Saturday Night Live with host and musical guest Ariana Grande was a risky wager given the current season’s malaise. SNL opened Season 41 with Miley Cyrus attempting a similar double-booking feat, and it was an unmitigated disaster. Selena Gomez was the last pop princess to grace Studio 8H with her presence, and that too was a season low.

But Ariana Grande earns a solid B in her first time hosting the show, and really…none of us should be surprised. Grande got her start in musical theatre and broke through in one of those relentless Nickelodeon kid shows (doesn’t matter which one, you get the idea). Many of our contemporary pop stars come up like this, and by their twenties have more performance swagger than Sinatra did at twice their age.

At the ripe old age of 22, Grande is a showbiz pro, and though Saturday Night Live doesn’t push her too hard, she turns in a fine night of work as host and musical guest.

Saturday Night Live addresses the current race for the White House with more Trump and Bernie and Hillary…as The Totalitarian Boor and The Grouchy Mensch and The Frantic Automaton, respectively. It’s interesting that these impressions of each candidate have not only stuck, but continue to define them. Clichés are trite, but most clichés are true. That’s kind of the point. And no matter your politics, you must admit SNL has captured the feel of each one of these politicians perfectly. With “Carson Endorsement,” “Hillary Campaign Ad” and the first third of Weekend Update, we see these parodies elevated (at times) to satire. And it’s a wonderful thing.

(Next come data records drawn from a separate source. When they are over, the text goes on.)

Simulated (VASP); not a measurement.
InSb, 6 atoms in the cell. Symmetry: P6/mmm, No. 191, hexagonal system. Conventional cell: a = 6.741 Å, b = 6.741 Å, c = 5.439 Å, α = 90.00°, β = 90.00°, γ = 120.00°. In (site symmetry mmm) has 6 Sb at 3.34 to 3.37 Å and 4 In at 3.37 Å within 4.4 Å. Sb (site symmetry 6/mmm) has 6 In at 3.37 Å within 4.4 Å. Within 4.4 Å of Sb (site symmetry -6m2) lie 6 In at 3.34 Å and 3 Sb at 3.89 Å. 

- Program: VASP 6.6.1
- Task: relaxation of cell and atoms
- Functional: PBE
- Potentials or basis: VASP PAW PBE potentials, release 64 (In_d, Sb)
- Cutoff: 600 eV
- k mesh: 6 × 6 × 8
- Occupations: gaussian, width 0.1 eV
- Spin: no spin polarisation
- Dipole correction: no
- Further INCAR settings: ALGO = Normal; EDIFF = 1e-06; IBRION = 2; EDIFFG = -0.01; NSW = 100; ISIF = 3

Worth mentioning: Larry David is back as Bernie Sanders. There are plenty of things to parody about Bernie. His disheveled, grumpy old Brooklyn demeanor is only one, though. David’s got that down, but it’s starting to run thin. It would be nice to see SNL dig a little deeper. Still, “I’m not five posts a day great!” and “My message is resonating with a very diverse group of white people” is a fine start.

The episode was worse for its running order. Though “Celebrity Family Feud” never quite fulfilled the promise of its premise, it should have happened earlier in the night. Same goes for “Sound of Music,” the last sketch of the evening (which should have been “Mermaids”). “Kids’ Choice Awards” was a solid piece to kick things off with (post-opening monologue and pre-tape “Hillary Campaign Ad”), but not strong enough to overcome the leaden “This Is Not a Feminist Song.”

Though most of us consume Saturday Night Live in small bits and pieces, days after its live broadcast, the fact that the show still happens live, with a live audience, does contribute to the success of each small part. The show’s running order has been a consistent problem all season. Enough of the right sketches in the wrong places can kill a show. And it certainly held this one back.

“This Is Not a Feminist Song,” a music video satire about modern American women trying to come up with a unifying anthem for their own empowerment, never gets any lift. It’s ultimately crushed under the weight of its over-complicated premise. The idea that women are diverse, that they have trouble agreeing on the political and social goals of feminism…that an inspiring song and video will be just the thing!...there’s something to all that. But successful SNL musical parodies tend to be very simple, very straightforward. Last season’s best sketch was the music video “Wishin’ Boot,” an absurdist country music anthem about a wish-granting cowboy boot—simple as that. The ideas behind “Feminist Song” would have been better dealt with in a sketch.

“Mermaids,” a “tale from the sea” about three sailors who survive a violent storm thanks to the rescue of three magical female sea creatures, is a mid-level, throwback style SNL sketch, elevated by Kate McKinnon’s performance and makeup. To see her “Shud” is to love it. And it’s good to see last year’s breakout star back in fine, character-crafting form.

Here’s what you need to know about Weekend Update: Riblet. If you are a Riblet (Bobby Moynihan) fan, you’re in for a treat. Michael Che’s so-called friend from high school who works at Friendly’s but thinks Che’s job is too easy crashes Update again…this time bigger than ever. But there are those Riblet detractors out there—good people who just can’t stand Bobby’s bluster and bombast. Look. It’s a Riblet world, folks. Look away if you must, but at least give it one more shot before you reject the Rib forever. As for me, I stand with Riblet.

Ariana Grande was mediocre at best performing two forgettable, corporate pop songs: “Dangerous Woman” and “Be Alright.” But let’s not hold it against her or Saturday Night Live. Grande’s opening monologue was spot-on, her entire appeal perfectly captured. Grande is an actress…a stagey comedian-type with a terrific singing voice (re: the cloying “Tidal” sketch). She’s used the corporate pop princess platform to get your attention. And now, with this appearance on SNL, she has it. And it’s clear: her career intentions have very little to do with music. Saturday Night Live recognizes this. That’s why they double-booked her. And all things considered, there’s really no harm in having an Ariana Grande on Broadway or in cheesy network sitcoms. It’s her music that’s banal, not her.

So no, this episode of SNL wasn’t terrible. That deep-felt horror we all felt upon hearing those dreaded words—“Ariana Grande as host and musical guest”—well, it turned out okay. No harm, no foul. Now, if we can just hold our sky-high expectations for Peter Dinklage as host in check…

SNL returns April 2 with Peter Dinklage and Gwen Stefani.